The tour was essentially an outreach tour throughout the Eastern parts of Washington State, reaching the communities of Yakima, Wentachee, Chelan, Cashmere, Pateros, Bridgeport, Omak, Tonasket, and Okanogan. In this competition’s history, some years, the winners are even able to give performances and classes to the children part of the El Sistema program in Yakima. Some might recognise El Sistema from Los Angeles Philharmonic’s Music Director Gustavo Dudamel; his musical beginnings were from El Sistema. The ladies would find themselves playing for over twenty schools and around twenty-four hundred school children, years ranging from pre-school to high school seniors. Repertoire was explicitly chosen for the school presentations. When asked, Xiao and Xenia stated that they picked pieces that were fun and flashy, and if possible recognisable; the more they can relate to the students, the better. As the week went by, it only grew more intense, yet there were no complaints; as the schedule was packed full of excitement and cheer.
As the winners of 2017 Frances Walton Competition, Xenia and I toured the part of Eastern Washington State for a week. This has definitely been one of the unforgettable and beautiful experiences for me. We had three concerts and more than twenty schools’ performances. It is precious and touching to see the excitement, happiness, and satisfaction on the audience’s faces, especially on the children’s faces. We prepared a special program with familiar songs and folk tunes for the children and students. Our performances always ended with the students’ questions and curiosity about music. It was such a joy to communicate with all the children and students face to face and to establish a musical connection with them. We always got more than twenty hugs from the children after each performance, which deeply moved me. I still remember their sad faces when they had to say goodbye to us. One of the girls in elementary school asked me if I can go home with her and play more music for her. At that moment, I had tears in my eyes and realised the enormous power of music to these children. Some children had never heard classical music before, but their faces told me that their lives were enlightened by our music. And my life was also totally brightened and enriched by the smiles and hugs.
Playing with Xenia was super fun. She has the ability to connect with the children really well. Not only does she enjoy chatting with the children — trying to get her away from the microphone during question time is very difficult — but she would charm them through her music. One really strong memory that comes to mind is when we would perform Piazzolla’s Libertango to every class, Xenia had this idea of improvising towards the end of the work. It was around day 3 that she began doing that, and that was also the day she started to walk around the classroom, or gym, or assembly hall, or whatever room we would be playing in, when we performed that work. I bet if she was not playing the violin, she would have danced and got the kids up to do it with her.

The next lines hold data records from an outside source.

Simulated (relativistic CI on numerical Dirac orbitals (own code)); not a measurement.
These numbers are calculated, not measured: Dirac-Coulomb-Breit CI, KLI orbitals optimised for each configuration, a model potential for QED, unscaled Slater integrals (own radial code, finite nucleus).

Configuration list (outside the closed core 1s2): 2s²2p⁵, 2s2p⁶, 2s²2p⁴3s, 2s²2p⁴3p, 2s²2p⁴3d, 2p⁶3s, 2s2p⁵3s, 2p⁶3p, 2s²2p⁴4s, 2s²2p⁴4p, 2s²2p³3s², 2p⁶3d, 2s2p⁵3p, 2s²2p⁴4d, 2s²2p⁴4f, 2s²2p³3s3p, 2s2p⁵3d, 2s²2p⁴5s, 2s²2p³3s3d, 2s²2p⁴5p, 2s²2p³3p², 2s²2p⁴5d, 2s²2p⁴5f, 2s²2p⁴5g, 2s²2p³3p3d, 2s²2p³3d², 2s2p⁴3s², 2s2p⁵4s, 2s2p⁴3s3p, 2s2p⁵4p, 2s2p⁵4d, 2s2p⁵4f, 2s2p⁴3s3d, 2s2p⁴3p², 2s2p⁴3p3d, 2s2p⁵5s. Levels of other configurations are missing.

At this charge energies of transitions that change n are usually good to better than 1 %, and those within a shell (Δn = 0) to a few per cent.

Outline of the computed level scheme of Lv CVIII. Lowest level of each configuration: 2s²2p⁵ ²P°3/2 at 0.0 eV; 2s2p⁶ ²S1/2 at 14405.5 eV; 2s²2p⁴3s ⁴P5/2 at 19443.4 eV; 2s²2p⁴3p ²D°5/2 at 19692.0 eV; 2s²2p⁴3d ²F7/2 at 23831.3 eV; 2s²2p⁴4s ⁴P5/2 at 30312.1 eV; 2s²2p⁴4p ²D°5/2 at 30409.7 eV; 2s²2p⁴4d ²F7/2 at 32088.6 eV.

The most amazing thing for me during the tour is that we never got bored or tired by performing the same program for more than twenty times. Every time we performed differently, with different feelings and moods. We were also inspired by different audiences every time. Every performance was special to us. The most beautiful thing for me is that music lives for that moment, for every moment. Even though I barely had time to practice during the tour, this experience enabled me to understand and perceive music more deeply. I remember after one of the concerts, an old lady came to me and held my hands saying, “Your music makes me feel young again.” All of these moments will stay with me in my lifetime, and become part of my music.
I will repeat Xiao’s words that the week we spent in Washington State was unforgettable and beautiful. The entire week was like one long fun ride through an amusement park. Xiao and I chose specifically chose repertoire with children in mind, thus flashy and short pieces, and or songs that they might recognise. A favourite for the school teachers was George Gershwin’s Summertime. However, for the children, they had more fun when Xiao and I played Monti’s Czardas, Piazzolla’s Libertango, and Khachaturian’s Sabre Dance. Xiao also charmed the students with her performances of Danielpour’s Mardi Gras and George Gershwin’s Preludes. What was more enjoyable was that these presentations allowed me to be a kid with them; I was allowed to act like a crazy fool and not feel ashamed of it. And like any partnership, there is always the more sane and settled one. And of course, Xiao was the more reasonable one. I am the younger one between us, albeit only by two years, but younger nonetheless. There was a time that she became so exasperated at me, she shooed me off the piano stool when I tried to demonstrate my poor piano skills to the children through a transcription of Tchaikovsky’s Dance of the Little Swans.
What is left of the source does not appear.